Mass shootings seem uniquely tragic because of the vileness of the perpetrators and the terrifying notion that a spa, supermarket, or school could become a killing zone in a matter of seconds. But everyday gun homicides and suicides, which receive far less media attention, kill many times more people. When considering the scale of the problem and possible paths to saving lives from guns, it seems almost pointless to consider the motives of individual killers. Sometimes a victim of gun violence is also the victim of a hate crime. More often, they are the victim of an abusive relationship. In some cases, they were simply in the wrong place at the wrong time. Statistically, if you die because of a gun it is likely because you used it on yourself.

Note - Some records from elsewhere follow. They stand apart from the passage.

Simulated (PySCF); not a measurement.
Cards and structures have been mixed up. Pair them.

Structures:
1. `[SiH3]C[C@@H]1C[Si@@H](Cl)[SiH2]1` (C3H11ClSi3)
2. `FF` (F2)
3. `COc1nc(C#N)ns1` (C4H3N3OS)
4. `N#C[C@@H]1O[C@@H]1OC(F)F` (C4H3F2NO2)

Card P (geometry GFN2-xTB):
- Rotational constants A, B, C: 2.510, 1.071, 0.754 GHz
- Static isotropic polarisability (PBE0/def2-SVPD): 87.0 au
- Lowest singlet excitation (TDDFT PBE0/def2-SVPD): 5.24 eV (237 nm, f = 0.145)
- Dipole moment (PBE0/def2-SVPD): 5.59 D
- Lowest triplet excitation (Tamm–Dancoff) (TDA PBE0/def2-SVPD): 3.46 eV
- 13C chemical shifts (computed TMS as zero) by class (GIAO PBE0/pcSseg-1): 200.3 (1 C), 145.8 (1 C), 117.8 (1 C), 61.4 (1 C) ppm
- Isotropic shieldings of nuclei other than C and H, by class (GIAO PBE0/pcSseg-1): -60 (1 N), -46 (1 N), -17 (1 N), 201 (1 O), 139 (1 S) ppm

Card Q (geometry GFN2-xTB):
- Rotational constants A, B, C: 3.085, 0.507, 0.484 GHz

From a thousand-foot view, gun violence is a public health problem and it calls for the unsexy kinds of policies that combat public health risks. States and cities can pass laws allowing the authorities to take guns away from people who are a danger to themselves or others. They can impose waiting periods on gun purchasers to prevent someone from buying a weapon in a heated moment and immediately using it, as the Atlanta shooter apparently did. States could also ban certain types of “assault weapons,” though handguns kill far more people than rifles. More broadly, reducing the number of guns in the country seems like a good way to reduce gun violence. Large-scale gun control measures at the federal level aren’t viable for political reasons—and courts have become extremely sympathetic to the argument of Second Amendment absolutists—but if the country as a whole wanted to enact strict licensing laws or ban handguns, as other nations have done, it could. That would almost certainly drive down the number of gun deaths and mass shootings.
People didn’t die in Atlanta because the killer was a racist or misogynist or hated sex workers. They died because that guy had access to a gun. People didn’t die in Colorado because of whatever hatred was in their killer’s heart. They died because that guy had access to a gun. The right question to ask after a mass shooting isn’t why did they do it? It’s what will it take for our gun laws to change?